One of the roles that faith plays in our lives - and not just for Christians, I think, but for all people of faith - is that it helps us to see a bigger picture than we would otherwise be seeing. It takes us beyond our singular expressions and experiences of ourselves and points us to something bigger - God, community, love, relationships…

But even in the face of this prevailing lure, sometimes our humanity takes over. Sometimes our propensity for getting lost in the details wins out over the lure of God to help us to see more.

I hear this in Paul’s letter to the church in Corinth. Paul planted. Apollos watered. And while both of those are admirable tasks, they’re both mere details in comparison to the growth - growth which could only come from God.

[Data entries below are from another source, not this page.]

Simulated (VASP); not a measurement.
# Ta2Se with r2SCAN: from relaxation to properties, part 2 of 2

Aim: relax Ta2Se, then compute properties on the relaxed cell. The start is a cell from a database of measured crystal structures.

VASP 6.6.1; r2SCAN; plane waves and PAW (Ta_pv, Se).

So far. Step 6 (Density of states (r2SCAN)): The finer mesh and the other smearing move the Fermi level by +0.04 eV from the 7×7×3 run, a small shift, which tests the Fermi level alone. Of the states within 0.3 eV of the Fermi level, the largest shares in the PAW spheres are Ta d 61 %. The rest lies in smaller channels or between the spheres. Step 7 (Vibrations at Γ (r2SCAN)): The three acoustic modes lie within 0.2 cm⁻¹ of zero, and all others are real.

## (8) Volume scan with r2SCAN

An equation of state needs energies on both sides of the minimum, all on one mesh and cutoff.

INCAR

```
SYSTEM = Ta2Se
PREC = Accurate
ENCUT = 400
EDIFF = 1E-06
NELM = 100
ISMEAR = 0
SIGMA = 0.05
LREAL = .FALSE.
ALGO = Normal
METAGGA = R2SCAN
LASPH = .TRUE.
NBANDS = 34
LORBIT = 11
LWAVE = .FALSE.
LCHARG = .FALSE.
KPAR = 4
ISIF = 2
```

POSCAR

The gospel lesson for today can be one of those that clergy nowadays might have a bit of trouble preaching.

The most glaring problem is certainly the condemnation of divorce. While nearly everyone would agree that the death of a marriage is something to be mourned, many of us also recognize that there are times when even that sadness is the healthiest thing for everyone involved. Though we know that marriage is a sacred covenant between two people and God, and that it should be protected from assaults, most of us also know that sometimes reality gets in the way of the ideal. Sometimes the dissolution of the covenant is necessary.

But even beyond that - for those of us who aren’t married or divorced - the Gospel lesson today gives words to challenge all of us. While most of us can handle the commandment not to murder, Jesus tells us we shouldn’t even become angry with anyone. It’s not enough not to cheat on your spouse, you shouldn’t even allow the idea to enter your head! And it’s not just that we are not to swear falsely, but that we aren’t even to swear the truth!

This is the kind of biblical passage through which we often find ourselves becoming lost in the details. It can be easy to see these words as a kind of checklist - this is what it takes to be the people of Christ.

But the message is bigger than a mere checklist could convey. We must be careful not to miss the forest for the trees.

Jesus is telling us that whatever we thought it meant to be faithful, we should assume that it’s more. Think about when you think you’re giving enough. Then give more.

That’s what it takes to be a part of the body of Christ. That’s what it takes to be in community.

For the past few weeks we’ve thinking about what it means to be a part of this community. We’ve talked about the emerging mission of the parish - and the ways we’d like to focus our ministry in this community. We’ve talked about the light that lives within each of us, and our calling to put it out there for everyone to see.

But throughout all of that - as we grow into the people that God is calling us to be - I pray that we never lose sight of the bigger picture. I pray that we never get lost in tasks and projects - the planting and the watering (as noble as they are) - at the expense of living our lives in joyous gratitude to God: the source of our growth.

So much of our life as a church can feel like it’s wrapped up in checklists. But our faith is bigger. Our God is bigger. And while we all give a lot - of our time and talents and treasures - God is calling us to more. Just when we think we’ve done enough, or given enough, of spent enough time and energy - that’s when it’s time to really see what we’re made of. That’s when it’s time to let our light shine.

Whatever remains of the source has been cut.